Throw into that themes on identity, manipulation, hubris, people trying to become gods and shaping the world(s) to their own desires, colonialism (oh, hello there), dealing with both personal suffering and the responsibility you have for the people around you, and how it is that we’re really connected with the people in our lives.
Oh, and only one of the worlds has “humans” on it. The rest (and the two halves of the other dimension) all have their own native beings which are all hard to explain because I apparently dislike using stock fantasy races in anything ever.
*bangs head against wall*
Eleven-year-old me just wanted to write a story about a girl who went from our world into another world and had adventures. That’s it, I swear.

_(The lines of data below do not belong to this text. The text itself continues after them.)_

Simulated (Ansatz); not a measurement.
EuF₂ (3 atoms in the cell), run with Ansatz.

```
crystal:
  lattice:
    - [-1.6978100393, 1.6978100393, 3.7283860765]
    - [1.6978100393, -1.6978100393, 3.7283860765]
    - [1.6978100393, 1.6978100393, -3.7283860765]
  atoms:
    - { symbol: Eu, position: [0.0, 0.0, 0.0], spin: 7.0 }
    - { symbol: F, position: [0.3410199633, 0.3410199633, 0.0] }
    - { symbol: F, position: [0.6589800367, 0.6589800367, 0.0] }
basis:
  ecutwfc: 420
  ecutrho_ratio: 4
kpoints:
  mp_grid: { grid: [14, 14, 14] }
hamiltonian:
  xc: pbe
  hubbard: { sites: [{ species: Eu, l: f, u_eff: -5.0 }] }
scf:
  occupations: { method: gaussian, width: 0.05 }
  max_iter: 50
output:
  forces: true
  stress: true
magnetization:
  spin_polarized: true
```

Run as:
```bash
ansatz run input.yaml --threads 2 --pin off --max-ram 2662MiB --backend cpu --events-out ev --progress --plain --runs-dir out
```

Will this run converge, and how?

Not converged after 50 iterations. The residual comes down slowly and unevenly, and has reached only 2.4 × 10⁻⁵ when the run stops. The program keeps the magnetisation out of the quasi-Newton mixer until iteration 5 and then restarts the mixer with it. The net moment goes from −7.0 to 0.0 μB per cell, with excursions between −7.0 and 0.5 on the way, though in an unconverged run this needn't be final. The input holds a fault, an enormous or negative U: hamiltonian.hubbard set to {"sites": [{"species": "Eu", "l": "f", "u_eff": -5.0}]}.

The Complex-Simple Pendulum
I could go on. The White Changeling series has its own share of complexity (which is mostly spoilers, so I can’t share it with you), but it’s relatively simple compared to the examples above, especially in the beginning of the series. This is due to the fact that I’m being super lazy about worldbuilding this time around, only building new things when I a) need new things and b) can’t conceivably steal them from other worlds I’ve made up.
For example: If you’ve read “Elf-Touched” (a short story in Dreaming of Her and Other Stories), then you’ll know that I stole Adren’s name from the Adren in that story, and you may even notice that the name Neidim sounds an awful lot like Nadin, and Reina sounds a lot like Rina. These stories are from completely different worlds, by the way, no matter how tempted I’ve been to combine them.
Which then makes me ponder about using the connections between unconnected worlds as either some sort of meta narrative, or that all the component parts are just part of my personal grab bag when it comes to worldbuilding. I’m still not sure which direction I’ll go (probably the grab bag. The meta narrative sounds a bit unnecessary). So, there you go. When I try to keep one thing simple, everything gets complex. When I try to keep everything simple, the one thing gets complex.